Patriarch of Georgia Refused Right to Pardon Prisoners?

Last week, Georgia’s Catholicos Patriarch Ilia II released a claim that the Patriarch should have the right to pardon prisoners.

After attending a play staged by prisoners at Rustaveli Threatre, Ilia II declared that from his point of view, the Patriarch should have the right to pardon prisoners and inmates. “We have discussed the issue with the Prime Minister and he will supposedly raise it,” Ilia II stated.

Following the statement, Georgian PM Irakli Garibashvili said that the Catholicos-Patriarch is the spiritual leader of the Georgian nation and his advice is important and valuable for the people.

The PM expressed his belief that increasing the Patriarch’s inclusion in the pardon process could be positive. “Therefore, the head of the government calls on the President and Parliament to consider the issue,” the government’s press service said.

Georgia’s Minister of Corrections, Kakha Kakhishvili, also supported the notion. “He is the leader of the nation. I don’t know any person wiser than him. Therefore, he should really have the right to pardon,” Kakhishvili stated.

Justice Minister Tea Tsulukiani, on the contrary, commented that giving the Patriarch such a right would go against the Constitution of Georgia, violating the principle of state and church separation. She added that if the Patriarch feels many prisoners deserve to be pardoned, he should make recommendations to the President in this regard.

Irakli Alasania, leader of the Free Democrats opposition party, stated that the government and the state have their own functions and obligations, as does the Church.

The issue was declared closed after the President of Georgia Giorgi Margvelashvili visited Catholicos-Patriarch Ilia II on December 3rd.

Following the visit, the President declared his love and respect for the Patriarch. “I would like to emphasize that it is everyone’s duty, especially that of politicians, to take care of this most important person for our country.”

A meeting was held following the statement where some Georgian MPs and representatives of the cabinet argued in favor of granting the Patriarch the right to pardon prisoners.

The President declared on Kavkasia TV that this is not the first time these fundamental issues have been raised.

He said, “the issue is clear and does not need further clarification.”

According to the President, the issue has been closed as a result of the “active engagement of civil society and very clear statement of the Church.”
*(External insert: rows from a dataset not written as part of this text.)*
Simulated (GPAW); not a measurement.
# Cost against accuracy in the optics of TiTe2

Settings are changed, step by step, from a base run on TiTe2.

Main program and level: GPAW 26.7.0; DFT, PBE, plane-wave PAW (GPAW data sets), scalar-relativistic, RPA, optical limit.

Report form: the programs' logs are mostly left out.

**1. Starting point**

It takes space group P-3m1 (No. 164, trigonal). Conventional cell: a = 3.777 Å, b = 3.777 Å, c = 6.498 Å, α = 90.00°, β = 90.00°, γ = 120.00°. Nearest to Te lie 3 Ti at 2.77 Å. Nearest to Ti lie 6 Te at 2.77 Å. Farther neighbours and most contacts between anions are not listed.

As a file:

A number of significant details of the President-Patriarch meeting have not been disclosed and it is doubtful whether they will be following the President’s ‘closure’ of the matter. The President further declared after the meeting that some politicians revealed their lack of a basic understanding of the details of Georgia’s statehood and the Georgian Constitution when they supported the debated notion.

Back in 2002, a Constitutional Agreement was signed by the Church and the President which specified the separation of functions of the State and the Church. The Agreement incorporates a secular state, where religion stands apart from the political processes and an agreement whereby the two institutions do not intervene in one another’s affairs.